Two large American groups representing Orthodox Jews responded to US President Donald Trump’s executive order barring migrants from seven mostly Muslim countries and refugees from around the world by warning against policies that would place any limits on immigration based on religion.
With the combined statement by the Orthodox Union and Rabbinical Council of America, all four major American Jewish denominations have criticized the executive order in some form. The Reconstructionist movement condemned the statement ahead of its signing Friday, while the Reform and Conservative movements condemned it on Saturday and Sunday, respectively.
The Orthodox statement came Sunday night and affirmed a statement first issued in December 2015 after Trump called for banning the entry of Muslims into the United States.
It is extremely rare for all four movements, which have split on everything from LGBT rights to Israel policy, to unite in opposing a presidential action.
While the Orthodox organizations said they recognize the need for protections against terrorists, they urged the administration to protect religious freedom.
“We call on all Americans to reaffirm that discrimination against any group based solely upon religion is wrong and anathema to the great traditions of religious and personal freedoms upon which this country was founded,” the statement says, and calls on “the United States government to recognize the threats posed by radical Islamists, while preserving and protecting the rights of all people who seek peace, no matter how they worship God.”

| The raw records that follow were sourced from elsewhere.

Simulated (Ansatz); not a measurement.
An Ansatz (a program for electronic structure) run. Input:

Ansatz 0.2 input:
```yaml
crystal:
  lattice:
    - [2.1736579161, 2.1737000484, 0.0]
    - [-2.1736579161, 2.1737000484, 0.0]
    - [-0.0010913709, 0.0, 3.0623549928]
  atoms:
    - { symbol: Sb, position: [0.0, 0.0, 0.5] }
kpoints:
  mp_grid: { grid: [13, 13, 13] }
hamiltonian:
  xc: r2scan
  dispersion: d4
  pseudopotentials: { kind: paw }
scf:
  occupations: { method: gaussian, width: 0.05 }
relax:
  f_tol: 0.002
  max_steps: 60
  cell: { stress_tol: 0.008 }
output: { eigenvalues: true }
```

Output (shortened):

Trump has denied that Friday’s executive order is a ban on Muslims, although the statements by the Reform and Conservative movements both assert that the policy is tantamount to a religious test for refugees, travelers and migrants. The executive order prohibits for 120 days all refugees from entering the country, with an indefinite ban on those from Syria. Citizens of seven Muslim-majority countries, including Iran, Iraq, Libya, Somalia, Sudan, Syria and Yemen, are barred from entry for 90 days.
A range of Jewish groups have opposed the order, and Jews joined protesters at airports across the country on Saturday to protest the ban.
The Zionist Organization of America appears to be the only major Jewish group to unreservedly support the executive order.